We have all heard this story time and again — a qualified and capable woman with ample experience doesn't get the job, while a man with possibly half the qualifications and zero experience gets it.
Why? Simply because he's a man.
Although this is something that happens often, these days most of us would like to believe otherwise. We try to convince ourselves saying, "Oh, no no, maybe that man had some particular competency that trumps (’scuse the pun) everything else" or "This could just be coincidental; we are living in the 21st century, after all!"
But the day America voted for Donald Trump as its President, it all stopped for me. There was no more making excuses for the men.
I can’t continue to live in my “false” paradise of a 21st century world when a misogynistic, racist and homophobic man has been put in charge of running a superpower by the millions who share the ‘ideals’ he campaigned for.
For a 21-year-old who grew up believing that this millennium belongs to millennials like me — modern, progressive and inclusive — the ‘myth’ has been shattered. For one, people of my gender — women — over the past few decades have made it out of the kitchen counters and nurseries that they were relegated to, but have had to face increasing harassment (sexual and domestic) at the hands of men who’re uncomfortable with the idea of giving up their space in the workforce and the accompanying decision-making powers that come from earning your own keep. But here we are, in a time where it is now going to be okay to be one of the harassers because “hey the president [elect] grabs women by the pussy”.
For a denizen of the modern world — one in which I see people who have finally been able to take tentative steps out of the fear-ridden claustrophobic tiny closets into a wide expanse filled with an increasing number of open-minded people who let them be and accept them as they are — the fear that people of alternate sexuality and gender would be pushed back with force into their corners is a little overwhelming. One is reminded of the famous lines of the Pastor Martin Niemöller poem.
“First they came for the Socialists, and I did not speak out—
Because I was not a Socialist.
Then they came for the Trade Unionists, and I did not speak out—
Because I was not a Trade Unionist.
Then they came for the Jews, and I did not speak out—
Because I was not a Jew.
Then they came for me—and there was no one left to speak for me.
If I cannot speak for the powerless minority, who can I speak for? Don’t their lives matter? Don’t #BlackLivesMatter too? To think that millions who belong to the same community that the most powerful man in the world today, Barack Obama, belongs to, will be increasingly and more vehemently asked to ‘go back to Africa’ after generations of them over centuries have lived as US citizens, makes me wonder if time travel is not a concept of metaphysics but one of regressing into an established social order of older times.
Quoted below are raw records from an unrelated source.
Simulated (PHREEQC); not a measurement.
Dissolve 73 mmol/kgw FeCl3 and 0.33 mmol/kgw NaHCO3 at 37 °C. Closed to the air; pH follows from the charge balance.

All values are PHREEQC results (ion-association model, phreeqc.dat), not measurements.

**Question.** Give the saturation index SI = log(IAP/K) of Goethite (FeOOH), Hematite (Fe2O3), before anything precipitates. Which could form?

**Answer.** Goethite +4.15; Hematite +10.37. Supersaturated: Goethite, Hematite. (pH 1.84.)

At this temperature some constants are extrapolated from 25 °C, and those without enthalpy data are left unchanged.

In a throwback to those times, will people with disabilities now be called invalids by the masses who think it was a good decision to elect a president who mocks people for having to live with physical limitations? I wonder what dignity the masses hope to gain for themselves — they who were marginalised by the establishment and not cared for while they struggled through joblessness and poverty, and therefore chose to vote against Hillary Clinton — when their leader is a man who cares not to accord dignity to the disabled.
As a young millenial woman, Donald Trump's comments on women make me squirm. Since birth, I’ve been accustomed to the notion that men and women deserve equal rights and equal pay and I have seen several people fight for the same. I have seen my parents work together as a unit and I grew up in an environment where my mom and dad both went out to work. I have been raised as an independent woman who should voice her opinions, keep an open mind, be inclusive, and live and let live.
Now, however, we have as the most-powerful-person-in-the-world-to-be, Donald Trump, a man who spews ideologies completely opposite to all of that. To see so many people chant the outdated views Trump holds makes me feel like the world as I’ve known it will cease to exist.
To be honest, it felt like some change was coming along in terms of women's rights. Women have been unstoppable in the past decade or so. Most companies offered equal pay, elected women CEOs and in every field, a woman has made worthy contributions.
The fact that Donald Trump has been elected not just affects these women now, but also puts a major setback to the hard work of noted women's rights activists such as Susan B Anthony and Alice Paul who had strived so hard to get us close to where we were. An environment that started seeming positive now has a dark cloud looming over it.
To put things into perspective for those who point to Donald Trump's “charming” daughter Ivanka Trump, she has a movement titled "Women who Work", which encourages and urges every woman to go out there and become independent earners for themselves. But it only sounds good until you see the picture for the movement which shows Ivanka sitting across a work table with her baby in her lap. Why can't women work without having to "balance" their family life and work life? For a while, there's been this idea that people try to propagate — that the mark of a "good" woman is one who can balance both. And Ivanka's so-called movement for making women independent fits right into that situation brought about by social pressure.
In fact, it also forms the basis for Donald Trump's statements surrounding abortion that he is against the whole idea of it. This also means that the bill passed by Obama to protect women's access to contraception and abortion could take a backseat. Being a woman, I can never get past why I can’t be the boss of my own body? Men certainly are not told what to do. Why should some man decide for me?
As for the secularist in me, coming from a country where Islamophobia is becoming all too real despite having among the largest Muslim populations in the world, Trump’s plan to ban immigrants because of their faith hits too close to home.
Taking his love for real estate a little too far, Trump had also proposed building a wall along the border of Mexico. Calling people certain offensive names is still the norm in some places, but now, we have a leader who wants to lead by a bad example and does so openly. Making fun of a person's family or heritage or cultural practices seems to be the socially-accepted practice in the coming era of Donald Trump's presidency.
The first thing that Trump needs to learn is to treat humans like humans. To treat women like fellow human beings and not as objects to possess. To treat minorities as humans, and not 'threats'. To treat people of different races as humans and not as stereotypes. To treat people with disabilities as humans and not as an inconvenience.
Bernie Sanders, in tears after the results were announced, has vowed to fight against whatever racist, sexist or inhumane measures Trump may adopt. While that does give someone like me hope, right now it seems like you're only safe in the US if you're white and have no pussy to 'grab'.
For the sake of humanity, I'm hoping against all hope that Donald Trump is miraculously a good president. Maybe somehow this responsibility will bring out the best in him. Fingers crossed.